Make a Tabletop Fire Tornado: Red and Blue Flames


Red & Blue Fire Vortex
Red & Blue Fire Vortex (Anne Helmenstine)

It’s fun and educational to make a tabletop fire tornado or fire vortex. Why not experiment with color, too? The easiest variation is the green fire tornado, but you can use other chemicals and a similar technique to get other colors or even multiple colors. This fire tornado showcases red and blue flames.

Materials

  • mesh waste basket
  • lazy susan or turntable
  • strontium nitrate (emergency flare)
  • methanol (Heet fuel treatment)
  • heat-safe plate (Pyrex or stoneware are good choices)

If you don’t have methanol, a different alcohol or lighter fluid will burn with a blue flame. I used strontium nitrate for red flames, which I got by cutting open an emergency flare and collecting the powder. You could also order pure strontium nitrate online or use another metal salt that burns red, such as a lithium salt.

Red & Blue Fire Tornado
Red & Blue Fire Tornado (Anne Helmenstine)

Instructions

  1. Set the waste basket on the turntable.
  2. Sprinkle a small amount of strontium nitrate (flare powder) in the middle of your plate.
  3. Set the plate inside the waste basket.
  4. Place the waste basket on the turntable.
  5. Dampen the strontium nitrate with the methanol and pour a small amount around it. Don’t get crazy with the fuel, at least until you know what to expect.
  6. Light the fuel and spin the turntable.
  7. You can let it go out on its own, blow it out, cover it with a pan, or douse it with water. The methanol burns quickly, so putting it out is not generally an issue. However, for the pyros out there who will get carried away, it’s good to know all the various ways you can safely extinguish the flames.

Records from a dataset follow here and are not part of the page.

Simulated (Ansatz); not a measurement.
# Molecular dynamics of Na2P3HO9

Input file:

I tried this project a few different ways. It’s possible to completely isolate the two colors from each other by placing the fuel (methanol) in two small metal cups and adding a pinch of strontium nitrate to one of them. You set the cups inside the waste basket, ignite the fuel, and slowly spin the turntable. It’s a spectacular effect, but it’s not the safest activity, since physics will pull the cups outward as you spin the basket. I think you’d get good results sticking the cups to a base using a hot glue gun, but I have not tried it yet.

Make It Red, White & Blue

You can add aluminum or titanium flakes to get white sparkles. Burning a separate pile of Epsom salts with methanol can give you white flames, though in my experience most products have enough sodium contamination to give you more yellow than white. There’s magnesium metal, which would certainly liven things up… not recommending, just saying.